Bonds began the day in the throes of yesterday's ongoing momentum. There was a bit of a pause during Asian market hours, but European trading quickly pushed US rates to new 2016 highs. Unlike most of the recent selling spree, European rates actually rose more than US rates today.
This ties in to one of today's key market movers--a Reuters story on next week's ECB announcement that was too detailed to not have some foundation in reality. The gist is not far out of line with what we've been worrying about for months--essentially that the ECB is indeed actively thinking of ways to break the bad news of tapering in 2017. For whatever it's worth, most of the ECB's alleged options include maintaining accommodation in some form (i.e. no abrupt end to QE in 2017), but for markets, the only important message is that accommodation will soon be decreasing.

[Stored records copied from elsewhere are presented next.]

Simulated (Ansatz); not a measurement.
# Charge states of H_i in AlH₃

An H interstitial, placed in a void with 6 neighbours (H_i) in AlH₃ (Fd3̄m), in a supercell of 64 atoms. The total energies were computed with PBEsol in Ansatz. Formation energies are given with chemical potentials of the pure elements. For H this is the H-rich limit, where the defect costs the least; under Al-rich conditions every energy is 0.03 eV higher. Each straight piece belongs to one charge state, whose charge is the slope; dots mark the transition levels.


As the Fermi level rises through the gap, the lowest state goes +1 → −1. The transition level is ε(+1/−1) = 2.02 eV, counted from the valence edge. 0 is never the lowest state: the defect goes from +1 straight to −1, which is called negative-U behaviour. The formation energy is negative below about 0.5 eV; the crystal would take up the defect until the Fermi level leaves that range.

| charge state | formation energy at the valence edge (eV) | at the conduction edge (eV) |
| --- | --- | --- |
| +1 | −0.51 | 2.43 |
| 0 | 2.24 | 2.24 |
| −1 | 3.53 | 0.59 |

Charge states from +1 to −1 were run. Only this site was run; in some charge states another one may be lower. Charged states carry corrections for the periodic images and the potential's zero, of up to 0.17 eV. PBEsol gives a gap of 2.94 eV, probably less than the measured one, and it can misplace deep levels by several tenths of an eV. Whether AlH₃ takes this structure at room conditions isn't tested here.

The morning's only important economic data--ISM Manufacturing (which came in at 53.2 vs 52.2) was overlooked. Bonds had already sold off enough by then that stronger data was relatively harmless. After consolidating into the European close, one final blast of selling momentum brought 10yr yields up to 2.492 before "value buyers" finally woke up to the buying opportunity. The buying ended up being more of a trial balloon, however.
Upon seeing that there wasn't much interest in bigger buying efforts on the night before NFP, buyers went back to bed. Bottom line, rates bounced in the afternoon, but were unable to make it below intraday technical levels around 2.43%.